The Relationship Between Real and Complex Numbers

Question

In mathematics involving waves, it is common to express cosine (or sine) with a different representation using the inverse Euler formula:

$$\cos(\theta)=\frac{e^{i\theta}+e^{-i\theta}}{2} \tag{1}$$

For example, the following expression can be rewritten using the inverse Euler formula:

$$\cos(5\pi t)\cos(6\pi t) = \left(\frac{e^{i5\pi t} + e^{-i5\pi t}}{2}\right)\left(\frac{e^{i6\pi t} + e^{-i6\pi t}}{2}\right)$$

And this makes the simplification/decomposition of this expression much simpler.

I was just wondering why Euler's formula can be used to seemingly convert a real number to a complex number. When I think of real numbers, I think of just a single number/scalar. I think of imaginary numbers, however, as a tuple of sorts, $(a,b),$ where $a$ is the real part and $b$ is imaginary part (but both $a$ and $b$ are real numbers of course).

In other words, I see the left side of $(1)$ as just a number and the right side as an ordered pair. How can a single number in any expression be replaced by this ordered pair and not "change the result"?

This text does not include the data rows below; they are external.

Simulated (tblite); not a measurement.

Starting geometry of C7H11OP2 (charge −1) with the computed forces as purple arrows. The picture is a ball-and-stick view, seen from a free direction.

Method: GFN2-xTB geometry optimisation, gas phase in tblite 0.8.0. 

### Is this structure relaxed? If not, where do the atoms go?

Of course, the imaginary part of the ordered pair in $(1)$ is $0,$ and I have heard people say that real numbers can be treated as complex numbers with an imaginary part equal to $0.$ However, how does one go about proving this? How does one know that any operation performed on the real and complex number will have the same result? I feel comfortable proving this on a case-by-case basis, but is there a general way to show that this can always be done?

Answer 1

How can a single number in any expression be replaced by this ordered pair and not "change the result"?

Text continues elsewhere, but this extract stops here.